UC tuition hikes as prime example of broken California

I’m sure people have seen the news about the proposed 8% “fee” increase (no tuition here, no sir) at UC for next year. The regents are trying to make it seem not so bad with a one-time discount for families under certain income limits. As if we’d all forget that college lasts generally a bit longer than one year. It’s like a mugger giving you a cookie.

I’d propose that this kind of thing – enormous fees on the one hand, penurious aid to “deserving” students on the other – is exactly why people hate taxes and hate government. It’s one of the fundamental neoliberal flaws that we need to face and fix. And Jerry Brown taking the Governor’s office again is a perfect hook to explain what’s gone wrong.

Check out this 2005 SF Chronicle article about the soaring cost of a UC education (about half what it is now). They talk about the cost of a UC education in 1975 being about $650. (UPDATE: That’s about $2500 in 2010 dollars, so only a 500% increase, not 2000%, lucky us.)

1975 is when Brown first took office. What has happened between then and now? Not just the sabotaging of the master plan by Reagan, although we’re seeing the same long game by the right in action elsewhere here in and in DC. Is the state poorer? Did all the teachers die and we have to import them from other planets?
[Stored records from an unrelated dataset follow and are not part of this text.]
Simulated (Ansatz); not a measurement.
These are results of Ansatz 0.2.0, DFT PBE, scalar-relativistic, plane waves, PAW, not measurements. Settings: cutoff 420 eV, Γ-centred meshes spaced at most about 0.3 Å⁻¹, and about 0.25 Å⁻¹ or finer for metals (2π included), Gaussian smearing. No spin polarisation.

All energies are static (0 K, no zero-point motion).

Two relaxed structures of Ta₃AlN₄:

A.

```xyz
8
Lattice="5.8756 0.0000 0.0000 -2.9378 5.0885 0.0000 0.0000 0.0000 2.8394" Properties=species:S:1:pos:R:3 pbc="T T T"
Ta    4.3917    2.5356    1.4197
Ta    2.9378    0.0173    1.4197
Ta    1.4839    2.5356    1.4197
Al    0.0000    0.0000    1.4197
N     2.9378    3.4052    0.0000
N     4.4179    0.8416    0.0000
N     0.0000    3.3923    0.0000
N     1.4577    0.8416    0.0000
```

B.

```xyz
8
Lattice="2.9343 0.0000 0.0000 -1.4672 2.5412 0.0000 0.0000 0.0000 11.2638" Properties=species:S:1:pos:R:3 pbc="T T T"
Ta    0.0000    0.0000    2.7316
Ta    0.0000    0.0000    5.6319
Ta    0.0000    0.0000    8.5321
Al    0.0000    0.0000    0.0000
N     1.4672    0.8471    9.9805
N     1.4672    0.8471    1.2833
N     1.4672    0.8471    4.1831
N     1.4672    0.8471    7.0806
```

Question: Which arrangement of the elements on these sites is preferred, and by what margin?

I know what I would imagine happened – taxes not keeping up, Prop 13 sucking away state budgets, the step from Free to Well Just A Little making it easy to keep adding Just A Little Bit More – but there’s actual data about this that I think it would be worth someone’s time to put together.

How much were people paying in taxes in 1975? At what levels? Where did that money go? How does that compare to now?

I think there’s a kind of fundamental bargain people make when they accept progressive income taxes – that everyone will benefit, that the money will go to the public good, and everyone is part of the public. Making people pay more as they make more and simultaneously giving them less is breaking that bargain. It makes people feel swindled. People hate it when they have to go to a bureaucrat and ask to be found worthy, “deserving”. They hate it from banks and insurance companies, and they hate it from the state.

But means-testing became The Smart Thing to do for liberals because it was focused and efficient and all part of reinventing government – the Washington Monthly style. Eventually it spread everywhere because we just didn’t have the money and what the hell else was there to do?

I think we need to turn away from that. “High fee, high aid” is completely wrong. If affordable public higher education is a public good – something that improves all of our society, not just the indvidual students – then it should just be cheap, period. Even for rich people, the horror.  

One thought on “UC tuition hikes as prime example of broken California”

  1. …the one that makes neo-conservative heads explode, is this:

    The purpose of public schools is not educate YOUR child, it is to educate your neighbor’s child.

    We have to restore this basic concept of “the common good”. Making sure that your child’s peers grown up educated is as fundamental as making sure that roads are paved in neighborhoods other than your own.